Vagina Envy is a funny little song by an obscure, old Sacramento punk band called Sewer Trout. They had several releases on the San Francisco punk label, Lookout! Records and were featured on the compilation The Thing That Ate Floyd (released 1988) with this very song. Their sound is very pop punk.
I want a vagina, but not just for sex
I want a vagina between my legs
I want a vagina instead of a cock
A cute furry pal to whom I could talk

I could have such fun and pleasure
Play with it in rainy weather
Put things in and take them out
Of my friendly female pouch

I want a vagina for no more wet dreams
Embarrassing moments, a bulge in my jeans
Unwanted erection, at the wrong time
If I had a pussy my urge I could hide

If I had a hole down there
Then I'd be without a care
No penile control of my mind
No dick to dominate my life

bridge
I would like to be a woman, even for a day
I think I'd see things in a slightly different way
When I walk down the street would construction workers yell at me (hey baby!)
If I went to Dance Park on Ladies' Night would I get in for free?
If I had a pussy, I'd make some new friends
Now girls don't like, I'm sure that would end
I would be buddies with the opposite sex
No more intruder or sexual threat

There's no good in sexual warfare
Treat people like they were blank there
Unless you find someone undressed in bed
Then I would look, I guess

This is obviously a song shooting for snickers from adolescent boys, but taking the lyrics seriously, you can read a lot into it. He alternates between self-loathing and hope for a better, alternate state of being in which he is free of the things he hates most about himself. Let's take it verse by verse.

The lyricist in the last two lines of the first verse tells us that he would talk to his vagina. Imagine the loneliness this person must feel, the alienation, so acute that he would rather change genders so that he would have a more interesting set of genetalia to talk to. The second verse is more hopeful. One is reminded of Winnie the Pooh when Piglet gives Eeyore a popped balloon, and Eeyore learns that he can pass the time by putting his broken balloon into the honey pot Pooh gave him and take it out again. One has the sense of childish play and discovery.
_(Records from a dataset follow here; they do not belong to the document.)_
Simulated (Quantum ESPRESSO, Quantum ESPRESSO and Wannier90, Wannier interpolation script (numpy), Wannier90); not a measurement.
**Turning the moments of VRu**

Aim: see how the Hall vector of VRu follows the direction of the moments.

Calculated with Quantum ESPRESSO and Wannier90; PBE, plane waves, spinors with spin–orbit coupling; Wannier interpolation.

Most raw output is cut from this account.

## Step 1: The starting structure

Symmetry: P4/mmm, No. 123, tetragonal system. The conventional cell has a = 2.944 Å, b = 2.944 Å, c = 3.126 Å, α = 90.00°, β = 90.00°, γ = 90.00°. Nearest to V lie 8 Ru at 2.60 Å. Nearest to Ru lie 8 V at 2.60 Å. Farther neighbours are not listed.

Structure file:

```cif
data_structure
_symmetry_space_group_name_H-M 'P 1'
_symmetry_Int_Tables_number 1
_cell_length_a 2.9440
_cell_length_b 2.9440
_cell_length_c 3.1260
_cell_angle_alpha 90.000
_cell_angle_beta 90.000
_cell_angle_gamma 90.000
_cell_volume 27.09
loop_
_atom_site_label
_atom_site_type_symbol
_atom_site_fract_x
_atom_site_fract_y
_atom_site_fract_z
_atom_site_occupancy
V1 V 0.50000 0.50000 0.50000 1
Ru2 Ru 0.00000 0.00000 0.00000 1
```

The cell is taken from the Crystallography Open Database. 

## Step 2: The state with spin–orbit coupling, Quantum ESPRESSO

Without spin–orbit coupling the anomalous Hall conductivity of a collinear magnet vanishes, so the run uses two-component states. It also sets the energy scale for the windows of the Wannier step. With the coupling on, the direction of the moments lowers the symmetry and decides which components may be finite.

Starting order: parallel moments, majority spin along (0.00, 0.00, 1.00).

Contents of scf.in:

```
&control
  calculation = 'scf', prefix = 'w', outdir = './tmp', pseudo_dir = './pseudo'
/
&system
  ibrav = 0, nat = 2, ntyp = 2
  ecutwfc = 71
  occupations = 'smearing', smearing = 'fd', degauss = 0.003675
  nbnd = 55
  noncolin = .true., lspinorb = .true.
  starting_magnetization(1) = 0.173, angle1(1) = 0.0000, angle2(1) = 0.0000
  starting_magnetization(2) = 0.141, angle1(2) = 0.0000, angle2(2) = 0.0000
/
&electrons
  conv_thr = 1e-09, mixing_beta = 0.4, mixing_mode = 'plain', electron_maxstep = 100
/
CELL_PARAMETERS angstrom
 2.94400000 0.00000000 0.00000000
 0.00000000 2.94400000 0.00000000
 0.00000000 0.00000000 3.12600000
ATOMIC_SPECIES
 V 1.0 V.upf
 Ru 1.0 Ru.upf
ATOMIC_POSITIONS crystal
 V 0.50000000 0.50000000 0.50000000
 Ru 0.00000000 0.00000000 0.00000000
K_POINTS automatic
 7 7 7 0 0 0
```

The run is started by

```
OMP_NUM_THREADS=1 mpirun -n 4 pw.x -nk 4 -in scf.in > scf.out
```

Then the songwriter sends us back to his feelings of self-doubt and self-loathing. He views his penis as an embarrassment and a nuisance. We see the shame he feels about his male sexuality. And then in the next verse, he returns to his fantasy of being a woman where femininity brings release to all his cares and burdens. Again he refers to the penis as a controller and a dominator, something that robs him of his free will. The last line could be a double entendre, could it not? Could the removal of the physical dick removed from his life be replaced by a metaphorical dick in the form of a overbearing male lover? The language he chooses makes us fear that unfortunate outcome for him.

In the bridge verse, which appears in the version on The Thing That Ate Floyd but not in other versions I have heard, he explores some of the practical considerations of being a woman. Would he be the object of other men's crass, leering advances? Would he get into clubs on Ladies' Night? Digging deeper, the unasked question is will he ever be free of gender distinctions, positive and negative, or is this a curse of all humankind? All these simple, practical problems, he says, would alter his understanding of gender and how society deals with it and bring him a degree of enlightenment. In the sense that feminization will make him a more complete person, one is reminded of Aristophanes's myth in Plato's Symposium about how the genders were once united but were split by the gods when they became too powerful. We are ever desiring reunification with our severerd other.

Next, in his feminine fantasy state, he is popular and accepted by the women that now reject him. He wants to be with them and not have them threatened by him. That is one way of reading the last line of that verse, but is there not another? Does he recognize that his maleness itself is a sexual threat to the women? Is he afraid that the dick dominating his life will drive him unwillingly to rape? Or is this just liberal, white, male guilt?

Finally the songwriter turns from the particular to the universal and comes to his point. He asserts that the genders should regard each other as equals rather than opponents. In most circumstances, he suggests, we should regard people as asexual. That is, not sexual beings with lusts and desires, or objects to be desired and taken, but rather mere people to hang out with. The exception, he notes, is when you find a naked someone in bed with you. Then it is permissible to treat them as a sexual thing.

Complex, lonely, conflicted -- the songwriter covers a lot of ground in a two and a half minute song. He creates a sense of the deep desire for unification we feel with the people we pursue sexually. It is union rather than the dick's domination and humiliation the songwriter aspires to. We could all benefit by pondering his wisdom.

Either that, or I've got too much time on my hands.